Ryan LaFlamme: These situations do arise. So there should be a plan in place?

Doug Plumley: Yeah. A general statement, but how I like to approach this is with a phrase: the pain index. If you’re not familiar with it, the idea is that those who are most responsible for fixing the problem should be closest to the pain. Let’s say a controller is periodically going offline and coming back online, but you’re kicking the notification out to the IT team, who can’t actually deal with it — it’s some physical-layer issue with the piece of hardware itself. Now you’re in this uncomfortable position where the IT people are getting annoyed, and maybe the OT people haven’t responded in a timely fashion according to the IT people. You want to put the people who can solve the problem closest to the alarms that are notifying them.

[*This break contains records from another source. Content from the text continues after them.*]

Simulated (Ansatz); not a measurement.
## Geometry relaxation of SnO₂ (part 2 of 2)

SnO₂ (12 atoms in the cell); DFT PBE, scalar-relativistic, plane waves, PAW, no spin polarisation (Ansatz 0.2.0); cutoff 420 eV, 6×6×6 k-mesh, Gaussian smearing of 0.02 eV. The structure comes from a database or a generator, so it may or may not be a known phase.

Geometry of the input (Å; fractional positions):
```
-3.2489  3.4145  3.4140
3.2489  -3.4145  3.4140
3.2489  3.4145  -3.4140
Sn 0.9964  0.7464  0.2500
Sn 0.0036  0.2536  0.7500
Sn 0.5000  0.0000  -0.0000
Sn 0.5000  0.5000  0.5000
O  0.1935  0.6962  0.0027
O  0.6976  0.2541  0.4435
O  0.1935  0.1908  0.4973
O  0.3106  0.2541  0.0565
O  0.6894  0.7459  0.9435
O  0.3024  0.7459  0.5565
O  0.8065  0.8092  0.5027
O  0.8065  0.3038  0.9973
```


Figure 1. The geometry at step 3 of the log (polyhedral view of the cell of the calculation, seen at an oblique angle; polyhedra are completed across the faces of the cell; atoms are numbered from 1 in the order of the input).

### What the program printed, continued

Ryan LaFlamme: Without naming names, walk us through an integration where things didn’t work — where the teams weren’t talking, weren’t agreeing, or it was a vocabulary issue. What was the root cause, and what was the eventual solution?

Doug Plumley: I have a lot of battle scars from failed integrations. When I first started getting involved on the OT side with BACnet — Ping was actually really helpful in this, by the way; I think he taught me a lot of what I know about BACnet — we had a major controls vendor having trouble integrating with our lighting system. Pretty common: Wi-Fi hub, gateway-style lighting system. I really got my feet wet on BACnet troubleshooting. I’ve done PCAP captures, I’ve used Wireshark — what’s the problem? I’ll figure it out. We did eventually figure it out, and it came down to Wireshark captures. This integration is one of the reasons I’ve really pushed internally — and have been vocal in the industry — about running OT networks the way we do IT networks. I am kind of the anti-daisy-chain, anti-ring person, unless you have a really good reason. The reason I was able to troubleshoot that effectively is because I had the ability to run simultaneous network traffic captures on both nodes that were impacted. At the end of the day, what I like to do is point the finger in the right direction. Not this, not this — it’s your fault, here’s why, and you’re going to fix it. That’s what it means to get down to a level of specificity where there’s no BS. We know what the problem is. We’re willing to help you figure it out. Let’s just get it done.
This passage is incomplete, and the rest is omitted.